Heard a story about how Marc Chagall deep in his nineties was shown a painting he had done around nineteen twelve and after looking for a moment he started to cry, so sweet such a quaint old man. His patronizing fans could not travel back with him to a drafty studio, his friends and the life he had back then, but the painting sent him down a long dark wormhole and left him smoking his pipe close by a wood stove, the smell of turpentine in the air and horses in the street, good times. Paintings have a way of absorbing events and experiences and then releasing them back during a moment’s contemplation, places lived and things seen.

To be clear I’m talking about real art and not whatever someone happens to have on the wall at the time, as easily forgotten as last year’s calendar. Original art from the hand of an artist has a presence museum posters or mass produced mall art don’t possess, similar in a way to the difference between music in live performance and anything recorded. It’s an argument that can be settled only by direct experience, and it’s the reader’s responsibility to verify this simple fact on their own. Assuming it’s so, by depicting a moment’s experience within a matrix of skill and manual effort, time is arrested and the artist manages to put a foot in the revolving door of daily experience.

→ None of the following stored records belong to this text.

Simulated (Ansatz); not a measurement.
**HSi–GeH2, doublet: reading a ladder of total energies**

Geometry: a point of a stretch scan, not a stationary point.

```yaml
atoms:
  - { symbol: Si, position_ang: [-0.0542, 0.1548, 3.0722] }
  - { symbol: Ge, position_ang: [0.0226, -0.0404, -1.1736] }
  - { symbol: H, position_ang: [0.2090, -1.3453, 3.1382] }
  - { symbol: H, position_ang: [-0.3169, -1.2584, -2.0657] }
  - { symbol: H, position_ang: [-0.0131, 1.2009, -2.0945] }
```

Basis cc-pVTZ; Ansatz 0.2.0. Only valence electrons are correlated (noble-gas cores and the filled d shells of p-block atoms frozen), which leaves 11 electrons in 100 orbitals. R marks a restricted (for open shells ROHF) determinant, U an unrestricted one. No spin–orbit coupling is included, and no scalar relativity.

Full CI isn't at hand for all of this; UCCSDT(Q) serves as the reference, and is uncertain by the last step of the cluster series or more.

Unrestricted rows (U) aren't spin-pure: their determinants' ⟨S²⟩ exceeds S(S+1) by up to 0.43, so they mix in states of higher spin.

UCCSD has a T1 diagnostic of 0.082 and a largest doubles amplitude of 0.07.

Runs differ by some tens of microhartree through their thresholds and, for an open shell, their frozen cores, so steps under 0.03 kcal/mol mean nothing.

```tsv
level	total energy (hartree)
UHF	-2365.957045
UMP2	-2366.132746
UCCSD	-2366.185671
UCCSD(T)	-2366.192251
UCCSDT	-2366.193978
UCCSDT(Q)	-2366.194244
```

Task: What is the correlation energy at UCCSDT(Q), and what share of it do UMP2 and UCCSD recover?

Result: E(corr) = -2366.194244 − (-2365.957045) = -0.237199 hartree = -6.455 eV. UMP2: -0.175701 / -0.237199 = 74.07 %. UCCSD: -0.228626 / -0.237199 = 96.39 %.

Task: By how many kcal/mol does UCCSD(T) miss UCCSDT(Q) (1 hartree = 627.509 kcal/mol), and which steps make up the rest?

A painting bought when young for too much money at the time, to celebrate graduation or the new job, to mark an arrival in a different city or just because you didn’t want to let it get away, will pay for itself over and over in the years ahead. From the date of purchase the painting forgets its artist and begins remembering the life of its new owner going forward. A few pieces of original art becomes a personal entourage, inhabiting the walls each time there’s a move and in between witnessing daily joy and strife, finally becoming a repository of all that mileage as close by as a cup of coffee and a moment to reflect. Art can bind a lifetime together by halting and gathering time in significant moments, creating islands in a
constantly-streaming river of memory and enabling more potent and tangible recollections than a tumble of old photos and videos with no artistic value of their own.
 

Time is flapping at the edges these days, the great wars overlap as centuries collapse and history becomes a blur, while possible futures are trending on a highly volatile and virulently contagious form of instantaneous group-think right there in everybody’s hand. The very act of painting speaks of a different time frame and the painting in itself insists on an extended attention span to even comprehend its image. Over time there’s also reason to wonder why it still seems so fresh and compelling when everything else in the room has become familiar and largely goes unnoticed. Art is a time-binder, a recorder and witness that lives with you and is seen every day, not sequestered on a bookshelf or compressed in a digital cloud, and having it around provides perspective on the years as they flow by.